Saturday, August 24, 2013

Mysteries of Technology



   A family of four is having dinner in a restaurant. The parents are middle-aged, their daughter in her early teens, her brother about eight. There is little conversation at the table: a word or two here and there, an occasional short sentence, a grunt, a snort. They seldom make eye contact; each of them is focused on his or her IPhone. It’s a scene right out of a subway car at rush hour. But the four are not strangers, not commuters hidden behind newspapers. They are a family, parents and children, each in a separate world, the world of the electronic gadget in his or her hand.

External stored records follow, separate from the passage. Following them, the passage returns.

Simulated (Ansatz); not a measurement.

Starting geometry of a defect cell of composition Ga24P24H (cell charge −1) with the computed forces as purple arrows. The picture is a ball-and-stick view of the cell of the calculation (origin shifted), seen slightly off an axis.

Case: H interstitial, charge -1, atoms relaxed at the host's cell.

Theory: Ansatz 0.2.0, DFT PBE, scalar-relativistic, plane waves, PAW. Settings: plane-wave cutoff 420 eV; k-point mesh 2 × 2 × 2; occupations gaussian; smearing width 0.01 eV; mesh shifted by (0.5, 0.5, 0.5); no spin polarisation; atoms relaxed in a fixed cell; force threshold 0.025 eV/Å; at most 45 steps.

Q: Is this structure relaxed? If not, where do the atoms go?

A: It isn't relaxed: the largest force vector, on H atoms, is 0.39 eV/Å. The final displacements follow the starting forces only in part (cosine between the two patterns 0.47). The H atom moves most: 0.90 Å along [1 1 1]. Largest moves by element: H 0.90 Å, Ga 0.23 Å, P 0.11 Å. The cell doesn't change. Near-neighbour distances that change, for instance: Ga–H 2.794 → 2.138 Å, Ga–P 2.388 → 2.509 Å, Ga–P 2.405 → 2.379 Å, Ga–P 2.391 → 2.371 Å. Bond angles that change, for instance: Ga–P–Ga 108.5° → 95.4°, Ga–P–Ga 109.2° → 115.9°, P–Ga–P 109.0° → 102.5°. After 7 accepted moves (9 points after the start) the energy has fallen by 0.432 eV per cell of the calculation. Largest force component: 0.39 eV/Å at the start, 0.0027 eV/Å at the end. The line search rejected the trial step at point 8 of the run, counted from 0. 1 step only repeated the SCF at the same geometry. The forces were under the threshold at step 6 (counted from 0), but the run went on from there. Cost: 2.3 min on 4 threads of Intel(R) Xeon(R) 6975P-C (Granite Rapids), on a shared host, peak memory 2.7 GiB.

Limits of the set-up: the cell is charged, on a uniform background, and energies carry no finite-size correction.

   In his apartment at the retirement community, a man with too little to do fires up his computer. Among his e-mails are three from his daughter, who lives on the other side of the country. The first is a video of his three-month-old granddaughter lying on the bed, smiling the world’s most beautiful smile. The second e-mail is a video of the man’s two-year-old grandson looking out the kitchen door and calling the chickens.
   “Here, chicken,” he says. “Here, chicken.”
   He stares through the screen for a moment then turns and runs toward the unseen woman with the electronic gadget in her hand.
   “Mama, chickens. Mama, chickens,” he says.
   The third e-mail is another video. His granddaughter is lying on the floor, laughing and excitedly shaking her little arms and legs. Her brother enters the picture. He has a blanket, which he carefully puts over her legs and stomach before bending down to gently kiss her on the forehead.
   Later, the phone rings. Does the man want to Skype while the kids eat lunch? Of course he does. For a half hour, he watches his grandchildren be children. And before the Skyping ends, he hears his grandson say, “Hi, Grandpa.”
   Strange, isn’t it? The technology that seems to destroy the intimacy of a family crowded into a restaurant booth somehow makes a grandpa feel so close to his grandchildren two thousand miles away. How does it do that?